BEREA – Smarter better be better.
General manager George Kokinis and coach Eric Mangini are trying to rebuild the Browns through discipline, effort, concentration and intelligence. The thirst for knowledge was obvious in their first draft last month.
First-round pick Alex Mack, a center, was the Draddy Award winner at California as the nation`s top scholar-athlete. Second-round receiver Brian Robiskie earned his marketing degree from Ohio State cum laude, was a two-time Academic All-American and a Draddy finalist.
Fellow second-round receiver Mohamed Massaquoi was Academic All-SEC and graduated from Georgia with a psychology degree. Second-round linebacker David Veikune was Academic All-WAC, and sixth-round cornerback Don Carey was accepted at Yale but couldn`t afford it.
Even free-agent tryout quarterback Graham Harrell was a finalist for the Draddy.
“If you look at some of the guys we got, there are definitely some intelligent guys,” Robiskie said.
The accolades are great, but mean little if they don`t translate to the field. After rookie minicamp last weekend, Mangini was cautiously optimistic.
“It`s new people, new system, everything is brand new and you want them to get everything perfect the first time,” he said. “It`s just unrealistic to have that expectation, but what I do like is the way they are minimizing the mistakes they made the prior day.
“That to me is a good sign of their ability to process information.”
A high grade-point average doesn`t necessarily equate to a good football IQ, and it certainly doesn`t mean someone can run, block or tackle. But a good performance in school usually signifies hard work and the ability to retain information, a trait Mangini has stressed several times since the draft.
More smart guys should also mean fewer wrong routes by receivers, missed blitz pickups by the linemen and blown coverages by the secondary.
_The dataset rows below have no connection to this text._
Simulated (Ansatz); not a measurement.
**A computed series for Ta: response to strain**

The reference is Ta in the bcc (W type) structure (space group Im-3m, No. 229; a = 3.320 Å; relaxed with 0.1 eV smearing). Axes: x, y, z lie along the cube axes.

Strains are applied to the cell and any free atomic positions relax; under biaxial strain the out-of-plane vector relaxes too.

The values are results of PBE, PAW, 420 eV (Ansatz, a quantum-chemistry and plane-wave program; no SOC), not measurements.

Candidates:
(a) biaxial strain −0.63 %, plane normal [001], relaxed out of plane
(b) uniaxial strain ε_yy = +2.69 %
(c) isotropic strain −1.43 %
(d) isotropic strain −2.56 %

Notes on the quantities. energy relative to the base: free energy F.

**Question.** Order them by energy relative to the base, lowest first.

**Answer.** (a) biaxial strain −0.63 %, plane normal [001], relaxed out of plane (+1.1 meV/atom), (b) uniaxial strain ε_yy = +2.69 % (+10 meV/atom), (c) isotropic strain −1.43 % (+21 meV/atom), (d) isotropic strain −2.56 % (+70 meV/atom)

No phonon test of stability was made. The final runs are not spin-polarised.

“When we`re up in the draft room, it comes down to the core characteristics, and that`s smart, tough, hard-working guys,” Mangini said. “The way that you measure intelligence isn`t just in terms of academics, although that`s somewhat of an indicator, but we also go through a process of what is their football intelligence. That comes through interviews and how they worked for the coaching staff.”
Mack seems like the ideal fit. He won the “Academic Heisman,” is a physical specimen at 6-foot-4, 307 pounds, has the versatility to play guard and passed Mangini`s rigorous job interview.
The Browns flew in Mack as the draft approached, gave him a crash course on their offensive system, put him through a series of interviews, then tested his recall.
“We test everybody that comes in,” Mangini said. “What type of retention is there going to be and how quickly can they pick up new things.”
How did Mack do?
“He did well. He did really well,” Mangini said.
Mack said he missed two questions when he forgot the terminology for certain blocks, and said the in-depth test separated Cleveland from the rest of the teams he visited.
“Being a smart player, knowing the playbook well and knowing how to communicate and how to get a play accomplished is important,” he said. “Offense isn`t simple. There are a lot of things you have to know.”
That was Mack talking during the draft. A week later, in the middle of minicamp, he was still adjusting to the thick playbook, new terminology and accelerated pace of the NFL.
“At Cal, you were a freshman and they kind of warmed you up to things,” he said. “Here, it`s jump right into it.
“It`s definitely an advantage to be quick-witted and know a lot about football, because they fly through things.”
Mangini never relaxes when it comes to preparation. He`s extremely thorough covering scenarios with his team, and quizzes the players – including a not-too-happy Brett Favre with the Jets last year – throughout the season on his game plan and the scouting report of the opponent.
He even plans to test the rookies through an interactive computer program while they`re away from the team facility.
“That`s some of the stuff the coaches are stressing, just knowing the game,” Robiskie said.
The Browns finally filled the final vacancy on their coaching staff.
George McDonald, who had been hired in February as offensive quality control coach, was named receivers coach Wednesday. He spent the previous two years as receivers coach at the University of Minnesota.